Living in a color-saturated world of screens, one might not imagine the intricacy and dynamism possible in black-and-white photography. Yet for the past five decades, artist Mariana Cook has made a life of creating vibrancy in photographs shot on medium format film cameras in natural light and developed in her darkroom on silver gelatin paper. With the constant evolution of technology, she has never strayed from her traditional process within the medium.

“I wouldn’t be myself unless I made photographs,” said the artist, who splits her time between New York City and Chilmark while also traveling the world to take photographs. And now, as preparation mounts between Cook and her collaborators for an expansive exhibition in Basel, Switzerland, in 2026 to showcase a series she has developed over the course of a decade, a look back at her career displays dedicated work and consistency of quality.
Growing up in New York, her family’s art collection provided opportunities for early contemplation of composition and expression. Treasured paintings, such as Willem de Kooning’s January 1st, provided Cook with breaths of color and organic shape. In 1958, when Cook was three years old, her parents built a home in Chilmark. As she grew older, the family spent every break she had from school on the Island, chartering a four-seater plane from LaGuardia Airport for $35 each way. Time on the Island in the salt air and oak forests, with fishermen and farmers, provided her the sensorial development of a young artist. When at age sixteen she took her first photography course at Exeter Summer school in New Hampshire, the medium became her translator. She finally had the tools to bring out her interior world.

In 1978, Cook, a recent college graduate, visited her father’s first cousin Katharine Graham, the then-publisher of The Washington Post, in her Lambert’s Cove home. It was there that Graham suggested Cook study under her friend, photographer Ansel Adams. Adams was seventy-six at the time, had had a famed career, and continued to work out of his Carmel, California, home. Adams took Cook on as a mentee, teaching her technical skills and critiquing her prints. For five years she traveled to California to work intensively by his side or corresponded with him from New York. As fast friends, the two discussed both art and life and remained close until his death in 1984. His great mentorship and friendship helped cement photography as her life’s pursuit.

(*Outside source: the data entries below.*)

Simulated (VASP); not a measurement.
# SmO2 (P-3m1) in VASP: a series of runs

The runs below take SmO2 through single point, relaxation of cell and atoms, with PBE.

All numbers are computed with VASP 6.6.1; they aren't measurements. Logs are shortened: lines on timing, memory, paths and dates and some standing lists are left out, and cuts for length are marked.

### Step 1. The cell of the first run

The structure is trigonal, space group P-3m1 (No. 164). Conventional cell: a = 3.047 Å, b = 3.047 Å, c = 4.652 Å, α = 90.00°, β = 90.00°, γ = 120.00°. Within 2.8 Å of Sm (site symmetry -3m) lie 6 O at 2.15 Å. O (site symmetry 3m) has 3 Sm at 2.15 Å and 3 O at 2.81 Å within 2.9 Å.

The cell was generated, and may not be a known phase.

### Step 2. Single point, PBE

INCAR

Her subject matter developed alongside her technical process. While Adams’s work focused on landscapes, Cook initially applied his teachings to portraiture. In 1983 she was commissioned to take a portrait of a renowned rare book dealer and his wife, and was introduced to their son, Hans P. Kraus Jr., a young curator of early and rare photography. It wasn’t until 1990 that their kinship became undeniable, and when Kraus visited the Vineyard from New York, Cook was pleased to find he could traverse both urban and rural worlds with her. In 1991, it was on the Island that he proposed.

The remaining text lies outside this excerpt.